RANDOLPH AIR FORCE BASE, Texas –
The bald eagle symbolizes the rights and freedom that Americans enjoy, so it was only fitting that the stately bird was displayed at the opening of an event that featured the riveting stories of a group of men who know more than anyone else what freedom really means.
John Karger, whose organization Last Chance Forever rehabilitates and releases injured birds of prey, introduced a real bald eagle as the Freedom Flyer Reunion's POW/MIA Symposium began in the Randolph High School gymnasium last week.
The symposium is perhaps the defining event of the annual reunion, which brings together the band of former Air Force combat pilots who survived the horrors of North Vietnamese prisoner-of-war camps in the late 1960s and early 1970s and were later requalified as pilots and given their own "fini flights" - renamed "freedom flights" for them - by Randolph's 560th Flying Training Squadron following the Vietnam War.
The stories of these remarkable heroes, told to the new generation of Airmen, leave little doubt that, although they were captured and subjected to unimaginable cruelty and deprivation, they were never defeated.
Retired Col. Jerry Driscoll, one of eight speakers at the symposium, discussed the infamous "Hanoi March," which took place two days after Independence Day in 1966. Dozens of American prisoners were herded through the streets of Hanoi, taunted, punched and kicked by an unruly mob incited by people yelling through megaphones.
"Ho Chi Minh (North Vietnam's leader) was calling us war criminals," he said. "He was going to put us on trial for war crimes."
Colonel Driscoll, who had been shot down just months earlier, said the event deteriorated so badly that the soldiers who were pointing guns at the prisoners as they marched through the streets had to turn their weapons toward the crowd to protect themselves.
Later, as the prisoners marched toward a soccer stadium, they found their only entrance blocked by people who were trying to harm them. Chaos ensued, and the people fell over each other in a pile four to five feet high. Colonel Driscoll said he managed to walk over the pile.
"That evening I felt like I was closer to dying than when I was shot down," he said.
The Hanoi March was a media event, planned to be a precursor to the war crimes trial, which never materialized.
"It turned out to be a media disaster," Colonel Driscoll said. "It got so much bad world press. We found out how much they valued world opinion."
Retired Col. Carlyle "Smitty" Harris, whose F-105 was shot down by antiaircraft fire in April 1965, exemplified the resourcefulness and camaraderie of the American POWs when he introduced the "tap code" to his comrades, a nonverbal form of communication developed in World War II and based on letters of the alphabet.
He said the Viet Cong "went to insane efforts to stop communication," but the Americans kept adapting, using a "mute code" and even talking through thick walls with the aid of tin cups.

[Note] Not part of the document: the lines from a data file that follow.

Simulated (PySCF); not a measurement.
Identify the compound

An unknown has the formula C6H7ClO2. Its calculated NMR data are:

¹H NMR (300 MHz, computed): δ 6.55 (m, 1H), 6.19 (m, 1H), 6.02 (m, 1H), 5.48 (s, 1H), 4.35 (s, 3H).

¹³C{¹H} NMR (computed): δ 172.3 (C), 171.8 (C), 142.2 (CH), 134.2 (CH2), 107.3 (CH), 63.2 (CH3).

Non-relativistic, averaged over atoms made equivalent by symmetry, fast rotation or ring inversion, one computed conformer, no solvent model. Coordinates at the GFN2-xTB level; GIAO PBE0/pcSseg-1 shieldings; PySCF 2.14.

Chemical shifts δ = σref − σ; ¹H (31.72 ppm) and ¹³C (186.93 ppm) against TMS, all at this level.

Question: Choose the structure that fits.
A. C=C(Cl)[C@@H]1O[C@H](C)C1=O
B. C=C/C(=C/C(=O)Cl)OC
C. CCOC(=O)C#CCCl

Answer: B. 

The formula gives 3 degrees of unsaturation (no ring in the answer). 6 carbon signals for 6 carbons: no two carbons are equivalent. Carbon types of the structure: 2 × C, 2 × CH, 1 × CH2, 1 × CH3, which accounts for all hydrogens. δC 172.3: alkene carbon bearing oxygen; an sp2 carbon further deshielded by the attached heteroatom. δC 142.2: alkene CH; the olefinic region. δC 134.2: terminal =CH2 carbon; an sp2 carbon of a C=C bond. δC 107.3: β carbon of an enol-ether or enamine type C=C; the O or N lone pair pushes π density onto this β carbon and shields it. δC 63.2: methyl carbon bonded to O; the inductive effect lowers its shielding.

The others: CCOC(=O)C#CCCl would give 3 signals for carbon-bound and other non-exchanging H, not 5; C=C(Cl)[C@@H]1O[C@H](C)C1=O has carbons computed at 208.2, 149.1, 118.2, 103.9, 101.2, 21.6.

"Every time they tried to shut down one form of communication, we came up with another that was more secure," Colonel Harris said. "The purpose of communication could not be overstated."
He said the Viet Cong's use of torture did not have its intended effect; it only strengthened the resolve of POWs.
"They absolutely failed," he said. "They got useless information and temporary satisfaction. It was a big mistake."
Colonel Harris said the Americans "had great pride in each other." Whenever one prisoner would become depressed, he "always had someone who would back him up and start the recovery process."
"We created an effective organization to thwart the enemy's efforts to extract information from us," he said. "That allowed us to come home with honor."
Another speaker, retired Lt. Col. Laurie Lengyel, who relayed the story of a failed escape attempt that brought "untold pain and suffering to hundreds of others," may have best summed up the POW experience.
"Until you've lost your freedom ... you don't know what freedom means," he said.